Loop hike up side of Cumberland Mountain to see enormous wind-carved Sand Cave and then over to White Rocks cliffs for expansive view south into Virginia.

How to get there

From Gate City, VA

  1. Continue on US 23/58/421 to Duffield, VA .
  2. Turn left on US 58/421 in Duffield and continue 11 miles to Stickleyville, VA.
  3. Continue on US 58 west where US 421 turns north and through Jonesville, VA.
  4. Proceed on US 58 about 25 miles to Ewing, VA although the highway is on a new bypass north of town.
  5. Turn right at traffic lights onto VA724.
  6. Proceed about a mile to the Thomas Walker Civic Park.
  7. Park in grass by pit toilets for day hike. (Park back outside gate if returning after dark.)
  8. Trailhead is behind the covered pavilion (which has only a handicapped parking space).

Travel time from Colonial Heights, TN was hour and half.

Route Description

Route is a loop hike formed by taking 3.6-mile Ewing Trail up to Ridge Trail, west over to spur to Sand Cave, then back east to White Rocks overlook. Finally, return along Ridge Trail to 0.5-mile shortcut down on White Rocks Trail to finish with Ewing Trail.

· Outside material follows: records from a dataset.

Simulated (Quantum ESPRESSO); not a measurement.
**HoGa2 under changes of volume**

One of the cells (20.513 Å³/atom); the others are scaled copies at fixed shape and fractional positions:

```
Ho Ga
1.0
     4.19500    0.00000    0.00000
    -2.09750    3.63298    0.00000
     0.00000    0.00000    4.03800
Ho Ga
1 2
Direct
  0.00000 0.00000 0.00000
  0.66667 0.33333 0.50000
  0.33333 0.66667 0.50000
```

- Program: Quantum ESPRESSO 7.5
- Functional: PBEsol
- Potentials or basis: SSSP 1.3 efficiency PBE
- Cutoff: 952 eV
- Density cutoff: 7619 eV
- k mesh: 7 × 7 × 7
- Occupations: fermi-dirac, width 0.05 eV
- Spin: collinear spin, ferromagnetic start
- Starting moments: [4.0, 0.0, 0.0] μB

Walk through picnic area past covered pavilion to trail leading into the woods. First section is narrow hiking path until it reaches the wider horse trail. Continue up and up through series of switchbacks. Once up on top, the trail will descend some on other side until Ridge Trail is reached. Take right until you see several horse hitching posts. Across the way is the spur trail to Sand Cave (in Kentucky), which drops down some big steps. Just before the cave the trail breaks into several options. Far left on the steps may require some creek hopping during wet weather, while the right is a narrow ledge to cross. Enjoy lunch at Sand Cave. Backtrack up to Ridge Trail. Take left to follow Ridge Trail (passing sign for White Rocks backcountry camping area) until another set of horse hitching posts. The sign here says only "200 ft" to overlook but it involves a climb up a crevice to reach White Rocks. Return back to trail signs to take left on White Rocks Trail down to Ewing Trail. Continue back down to vehicles.

Mileage Elevation Description
0.0 1684 Trailhead
0.5 1921 Intersection with horse trail/trail register
2.4 2931 Lower end of White Rocks Trail
3.6 3347 Intersection with Ridge Trail
3.7 3209 Spur trail for Sand Cave
3.9 3078 Sand Cave
4.1 3209 Back at Ridge Trail
4.9 3302 Ridge Trail at upper end of White Rocks Trail
5.2 3291 White Rock overlook
5.4 3302 Back at upper end of White Rocks Trail
5.8 2931 Back at Ewing Trail
8.2 1684 Back at trailhead

Typical Conditions

Being a national park, the trails are fairly well maintained. Varies from narrow hard packed hiking-only trail to wide roadway/horse trail. The path is very rocky at times with loose gravel. Another challenge is diverting water off the trail, thus many water bars. After a rain, several water crossings will be encountered which might have few well placed stepping stones in place (or not). Access to White Rocks overlook a steep climb up a crevice.

Although most of the trail route can be used by horses, there were no piles of evidence of recent use; however, hoove prints could be seen in the clay.

Fees, Permits, etc.

Located in Cumberland Gap National Historic Park. No permits or fees required for day hiking. Permit needed from main park visitors center if camping in the backcountry. There is a trail register along the way. Dogs need to be on a leash.

After the Hike

Duffield is closest town on way back with several fast food options.

Misc. Information

Sand Cave has been formed by wind, not water, erosion of the overhanging sandstone. The cave contains football field-size beach of deep sand opening to a lush woodland entrance. It is a great place to have lunch (pack trash out!) in the coolness. The large cavern also echos, thus larger groups can be noisy. If solo, then just the calm dripping of a small waterfall by the entrance will be heard.